The Fort Worth Independent School District Board of Trustees voted unanimously to terminate the contract of Georgia Clark, an English teacher at Carter-Riverside High School who joined the school district in 1998, according to The Washington Post.
"Once the tweets came to light, so, too, did other allegations, and it was my professional judgment that it was in the best interest of the district," Superintendent Kent P. Scribner said after the vote, according to the Fort Worth Star-Telegram. Clark has 15 days to appeal the decision to the Texas Education Agency, according to KTVT.
In a review by the school district obtained by the Post, officials said Clark didn't realize her tweets were public last month when she reached out to ask Trump "for assistance in reporting illegal immigrants in the FWISD public school system."

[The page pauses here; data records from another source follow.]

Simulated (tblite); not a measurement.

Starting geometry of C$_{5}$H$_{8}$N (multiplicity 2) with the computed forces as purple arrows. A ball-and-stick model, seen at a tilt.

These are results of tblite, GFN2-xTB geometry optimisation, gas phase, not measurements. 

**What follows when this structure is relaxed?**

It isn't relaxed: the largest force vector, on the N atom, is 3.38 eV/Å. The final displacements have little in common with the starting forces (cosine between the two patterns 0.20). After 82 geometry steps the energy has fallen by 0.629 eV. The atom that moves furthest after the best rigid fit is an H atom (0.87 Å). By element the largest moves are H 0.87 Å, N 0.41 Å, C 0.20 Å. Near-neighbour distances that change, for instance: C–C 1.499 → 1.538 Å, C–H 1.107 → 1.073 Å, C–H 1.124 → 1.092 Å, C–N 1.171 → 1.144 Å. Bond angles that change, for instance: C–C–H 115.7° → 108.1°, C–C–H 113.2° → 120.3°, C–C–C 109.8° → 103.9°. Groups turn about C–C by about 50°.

“Mr. President,” Clark wrote May 17 in a since-deleted tweet, “Fort Worth Independent School District is loaded with illegal students from Mexico. Carter-Riverside High School has been taken over by them.”
In another tweet, Clark told Trump she needed protections for reporting students who were in the country illegally.
“Texas will not protect whistle blowers,” she wrote. “The Mexicans refuse to honor our flag.”
The Supreme Court in 1982 struck down a Texas statute that allowed school districts to deny public education to undocumented students, determining it to be a right under the Equal Protection Clause of the 14th Amendment, according to the Star-Telegram.
Clark's tweets prompted an investigation and unearthed a history of similar incidents that included disciplinary action in 2013 after Clark called a group of students "little Mexico" and another student "white bread," according to the Post.
The Star-Telegram reported the board recommended her employment be terminated in 2013, but the firing was stopped after a teacher group intervened, according to the newspaper.